Data set information.
You get information on most data sets
- Physical sequential eg a listings file
- PDS’s such as SYS1.MACLIB
- Linear data sets, such as MQ or DB2 logs and page set sets
- Striped data sets, such as MQ logs, have a record for each volume used. I had a log with two stripes, and had two records, one for each volume.
- Temporary data set may have no I/O to disk if the data can be kept in VIO (virtual memory). It may still have Application Manager reads and write.
But only some data on PDSEs. The read I/Os were from the SMSPDSE address space which caches PDSE directory information. When the binder output a load module to a PDSE load libary there were SMF 42.6 records for the write, from the SMSPDSE address space. There were no records produced when I had a C program write to a member of a PDSE.
Storage Controller caching information.
For a disk read, if the data is in the cache of the Storage Controller, the data can be returned immediately; this is a cache hit. If not, then a disk will have to be read to get the data; this is a cache miss.

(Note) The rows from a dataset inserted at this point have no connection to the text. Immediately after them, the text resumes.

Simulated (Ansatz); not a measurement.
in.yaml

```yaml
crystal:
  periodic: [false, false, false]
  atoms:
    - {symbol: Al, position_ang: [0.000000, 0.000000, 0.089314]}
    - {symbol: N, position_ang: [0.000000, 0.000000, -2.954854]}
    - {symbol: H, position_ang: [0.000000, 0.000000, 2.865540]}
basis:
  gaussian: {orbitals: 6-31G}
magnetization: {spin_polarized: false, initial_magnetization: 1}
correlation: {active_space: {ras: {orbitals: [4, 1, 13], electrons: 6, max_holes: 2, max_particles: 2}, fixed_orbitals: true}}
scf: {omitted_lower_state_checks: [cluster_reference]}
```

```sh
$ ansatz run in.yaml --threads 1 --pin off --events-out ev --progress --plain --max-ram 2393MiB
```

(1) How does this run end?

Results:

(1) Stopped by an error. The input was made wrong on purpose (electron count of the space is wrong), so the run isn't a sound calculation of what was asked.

For a disk write, usually the data is written to the Non Volatile Cache, and the request returns. This is known as DASD Fast Write (DFW). At a later time, the data is moved from the cache to the disk. This is a cache hit. If the request says do not use cache (Bypass DASD Fast Write) this counts as a cache miss.
- There is a count of total normal cache requests (read and write), and a count of cache hits (read and write). This normal cache request usually process a couple of tracks.
- There is a count of total normal cache write requests, and a count of normal cache write hits.
- You can calculate the number of normal read caches, from (total cache – write cache).
- There is a count of sequential cache requests. This request tells the storage controller to bring many records into the cache, or this is going to write many records to the cache. There is one combined counter for read and write requests.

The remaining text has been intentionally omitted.